7 For not one of us lives for himself, and not one dies for himself; 8 for if we live, we live for the Lord, or if we die, we die for the Lord; therefore whether we live or die, we are the Lord’s. 9 For to this end Christ died and lived again, that He might be Lord both of the dead and of the living. Romans 14:7-9

31 Whether, then, you eat or drink or whatever you do, do all to the glory of God. I Corinthians 10:31

Therefore if you have been raised up with Christ, keep seeking the things above, where Christ is, seated at the right hand of God. 2 Set your mind on the things above, not on the things that are on earth. 3 For you have died and your life is hidden with Christ in God. 4 When Christ, who is our life, is revealed, then you also will be revealed with Him in glory. Colossians 3:1-4

Many other passages could be adduced; but these should suffice for our purposes. I simply wanted to reinforce the notion that to be a genuine Christian theologian is really to be a growing and moving disciple of Jesus Christ. I have come across theologians out there who treat being a “theologian” like it’s a profession; of the type that you clock in and out of. These are mainly academic theologians, or pastors who look at what they do as a discipline, or again, as a profession that they do, at points of the day, and then don’t do at other points of the day. I don’t actually take this mode of existence, though, to be an iteration of a genuinely Christian theologian. A genuine Christian theologian is someone who understands the gravitas of what the Christian life or existence entails. That is, the Christian theologian understands that all that they do, and are, is consumed by God, who is a jealous God. They understand that they aren’t their own, but have been bought with a price; the price of the blood of Jesus Christ. They recognize they can do nothing apart from the True Vine, and that their lives always have the gift and the burden upon it to represent the Christ, who is their life, to their families, the church, and the world. This type of existence isn’t one where you take your theologian hat off, and put your weekend warrior hat on; so on and so forth. To be a Christian theologian is a totalizing way of life; again, consumed by the One Who is our life: Jesus Christ in the triune God. Being a Christian theologian isn’t merely a “lifestyle,” but it is indeed to live life, coram Deo. Being a Christian theologian isn’t a performance we manufacture for others; but it is instead, an existence wherein we are constantly bearing witness to the hope that is within us, for us, and for the world. Being a Christian theologian involves constant labor, motored by the resurrection power of Jesus Christ; indeed, as that power is breathed into our lives, afresh anew, moment-by-moment, in and through the Holy Spirit. Being a Christian theologian isn’t primarily tinctured by being one of the ‘schoolmen’; instead, being a Christian theologian entails a life of deovtio Christi via participatio Christi. Being a Christian theologian is simply the Christian existence, it is the Christian life before God; from God, in participation with God unto all time and eternity.

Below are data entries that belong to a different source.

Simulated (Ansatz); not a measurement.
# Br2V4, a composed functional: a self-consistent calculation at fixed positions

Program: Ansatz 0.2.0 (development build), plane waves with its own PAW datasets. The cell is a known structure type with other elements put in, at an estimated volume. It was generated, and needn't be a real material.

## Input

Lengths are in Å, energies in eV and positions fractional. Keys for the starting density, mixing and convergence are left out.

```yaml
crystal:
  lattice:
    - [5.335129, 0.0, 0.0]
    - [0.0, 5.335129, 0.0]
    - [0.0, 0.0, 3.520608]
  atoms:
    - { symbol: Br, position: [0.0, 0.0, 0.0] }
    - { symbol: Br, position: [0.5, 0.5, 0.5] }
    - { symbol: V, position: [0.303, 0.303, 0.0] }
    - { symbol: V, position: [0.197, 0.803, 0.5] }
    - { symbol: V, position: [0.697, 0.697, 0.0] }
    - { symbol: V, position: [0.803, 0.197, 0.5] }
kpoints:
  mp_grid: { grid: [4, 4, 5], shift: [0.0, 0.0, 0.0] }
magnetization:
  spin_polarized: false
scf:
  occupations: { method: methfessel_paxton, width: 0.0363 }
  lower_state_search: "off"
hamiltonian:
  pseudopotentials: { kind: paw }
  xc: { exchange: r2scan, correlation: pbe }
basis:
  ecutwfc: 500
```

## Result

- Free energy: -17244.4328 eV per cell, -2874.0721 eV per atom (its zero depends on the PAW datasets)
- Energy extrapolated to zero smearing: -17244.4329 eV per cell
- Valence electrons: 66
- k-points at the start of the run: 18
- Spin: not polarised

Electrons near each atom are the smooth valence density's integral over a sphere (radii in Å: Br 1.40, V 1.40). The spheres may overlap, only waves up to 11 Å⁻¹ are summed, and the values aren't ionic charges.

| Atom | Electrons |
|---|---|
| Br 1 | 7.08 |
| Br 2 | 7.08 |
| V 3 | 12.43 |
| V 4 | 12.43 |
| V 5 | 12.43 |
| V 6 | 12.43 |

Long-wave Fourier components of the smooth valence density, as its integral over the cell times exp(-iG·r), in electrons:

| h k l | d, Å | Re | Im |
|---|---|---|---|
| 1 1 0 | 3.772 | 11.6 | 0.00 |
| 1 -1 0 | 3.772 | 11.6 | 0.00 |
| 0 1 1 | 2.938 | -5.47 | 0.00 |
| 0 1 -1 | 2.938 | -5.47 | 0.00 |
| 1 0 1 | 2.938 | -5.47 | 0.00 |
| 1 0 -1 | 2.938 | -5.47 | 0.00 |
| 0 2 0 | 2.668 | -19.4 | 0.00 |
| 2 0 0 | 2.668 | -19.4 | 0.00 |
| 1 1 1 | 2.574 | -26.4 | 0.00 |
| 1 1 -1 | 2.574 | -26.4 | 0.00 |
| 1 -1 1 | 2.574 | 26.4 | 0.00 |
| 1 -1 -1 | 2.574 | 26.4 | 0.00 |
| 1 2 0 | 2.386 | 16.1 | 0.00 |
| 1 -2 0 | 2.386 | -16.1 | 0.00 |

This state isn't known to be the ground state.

I have grown weary of the so-called professional theologians. There is no love or passion of Christ there, for the most part. It is a manual-Christianity wherein the performer walks through the hoops of what being a professional theologian entails. There is a theology of glory underneath the professional theologians’ vector; you know “publish or perish.” The CV is king, and it is used as the reduction of the persons’ life within the professional guild of the theologians. A person, in fact, doesn’t even need to be an actual Christian to be a professional “Christian” theologian. A professional theologian is considered a better theologian if they are dispassionate, and discursively removed from the panoply of the lowly regular people Christians out there. For the professional theologian there is a premium placed on the intellect, and its force of brute power while it sits in the room at the annual theological conference[s].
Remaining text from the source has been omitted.